In terms of the current law, interest earned by non-resident lenders from South African (“SA”) resident borrowers is generally exempt from SA income tax. The interest may be sourced or deemed to be sourced in SA, but the exemption applies provided that the non-resident lender did not carry on business in SA through a permanent establishment (“PE’) during the relevant year of assessment, in the case of legal persons. In the case of individuals, the interest will be exempt from SA income tax provided that the nonresident was not physically present in SA during the relevant year of assessment for more than 183 days.
In February this year, changes to this exemption were announced as part of a number of amendments intended to close “sophisticated tax loopholes”. In this regard, the Budget Review states that “The purpose of this exemption is to attract foreign investment, but the overly broad nature of the exemption means that investors in tax havens can invest in South African debt with little restriction. The exemption will be restricted to contain the leakage. However, none of the changes anticipated will affect foreign investment in South African bonds, unit trusts, bank deposits or the like.”
The proposed amendments to the interest exemption, if promulgated in the current format, do much more than close tax avoidance schemes. They may end up discouraging foreign investment in SA.
Generally, interest earned by a non-resident from a SA resident borrower will be sourced or deemed to be sourced in SA under section 9(6) of the Income Tax Act, 58 of 1962 (“the Act”) and will, therefore, be subject to SA income tax unless an exemption applies or an applicable double tax agreement (“DTA”) provides relief.
In terms of the proposed amendments, such interest will only be exempt from SA income tax if it is earned in respect of Government debt, instruments listed on the JSE, debt owed by a bank, debt owed by the South African Reserve Bank (“SARB”), debt owned by another non-resident (for example debt owned by a SA branch of a foreign company), the purchase or financing of goods imported to or exported from SA, dealer and brokerage accounts or certain interest distributed by certain collective investment schemes.

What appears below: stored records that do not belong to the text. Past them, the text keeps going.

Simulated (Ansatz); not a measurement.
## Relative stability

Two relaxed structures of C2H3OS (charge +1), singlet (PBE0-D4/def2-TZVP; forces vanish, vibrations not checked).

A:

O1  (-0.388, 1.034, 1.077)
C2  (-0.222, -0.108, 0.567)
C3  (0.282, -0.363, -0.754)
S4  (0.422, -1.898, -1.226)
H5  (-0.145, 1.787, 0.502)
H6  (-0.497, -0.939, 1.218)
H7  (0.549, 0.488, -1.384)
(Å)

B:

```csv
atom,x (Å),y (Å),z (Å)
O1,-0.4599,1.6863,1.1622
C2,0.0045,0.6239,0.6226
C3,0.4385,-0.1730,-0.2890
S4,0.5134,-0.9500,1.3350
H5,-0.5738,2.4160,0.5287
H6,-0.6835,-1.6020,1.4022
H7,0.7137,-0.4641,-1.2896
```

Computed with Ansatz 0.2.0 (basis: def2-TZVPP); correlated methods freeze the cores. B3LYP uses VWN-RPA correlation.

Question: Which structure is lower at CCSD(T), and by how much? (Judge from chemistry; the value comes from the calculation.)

This means that interest earned by a non-resident on shareholder’s loans or through fiscally transparent investments funds such as private equity and hedge funds will, with effect from 1 March 2011, attract SA income tax.
A number of issues are not adequately dealt with in the proposed legislation and it is expected that some of these issues will be addressed in the next draft.
Furthermore, the limited exemption will not apply if the non-resident carries on business in SA through a PE situated in SA. This PE exclusion should only apply if the interest is attributable to the PE exclusion. If the local PE has no link to the interest earned by the non-resident, it is submitted that the interest should still qualify for the exemption.
The proposed legislation makes no exception for interest earned by a non-resident from a headquarter company. If the proposed headquarter company regime is to have any chance of success, it is submitted that the exemption must be expanded to include interest earned by a non-resident from a headquarter company.
The proposed legislation makes no provision for the collection of the income tax from the non-resident. There is no provision for a withholding mechanism. It appears that the non-resident will simply be required to register as a taxpayer in SA and be liable for income tax at a rate of 33% on the interest earned. In terms of general principles, the non-resident should be entitled to income tax deductions for the expenditure actually incurred in the production of the interest income. This can of course all be done by e-filing. However, unless the proposed legislation is amended to include clear rules on how the final tax liability will be calculated and collected, the South African Revenue Service (“SARS”) may have a difficult time enforcing the tax.
Interest earned by a non-resident from a SA branch of a foreign company, will continue to qualify for the exemption. Therefore, if a SA branch of a non-resident is funded by another foreign entity in the group, the non-resident investor has a better SA tax result than if the non-resident established a subsidiary in SA. Although, SA branches of foreign companies will in future be subject to the thin capitalisation rules, the favouring of SA branches over SA subsidiaries of foreign companies could not have been intended.
The proposed legislation applies in respect of any interest that accrues, is received, becomes payable or is deemed to have accrued on or after 1 March 2011. This means that it applies to existing debt instruments. Depending on the gross up provisions of existing instruments, SA borrowers may find that their cost of funding has increased significantly. This increased cost of funding may in turn result in the interest payable on the debt exceeding the exchange control limits and the interest payments approved by SARB at the time that the debt was introduced to SA, which may, in turn, result in the payment of the increased costs being illegal.
Finally, a number of the DTAs concluded by SA will provide relief from the proposed income tax on interest earned by non-residents provided that the interest is not attributable to a PE which the non-resident has in SA and that the non-resident is the beneficial owner of the interest. This includes some DTAs with so-called ‘tax havens’. Unless SARS embarks on another round of renegotiating DTAs to limit the relief for interest earned by non-residents, non-residents will be able to circumvent the tax by providing the funding through an entity tax which is resident in an appropriate DTA jurisdiction.
The real downside of the proposed legislation is that if routing the funding through an appropriate DTA jurisdiction is too costly or administratively burdensome, non-residents will simply increase the cost of funding to the SA resident borrowers or take their funding elsewhere.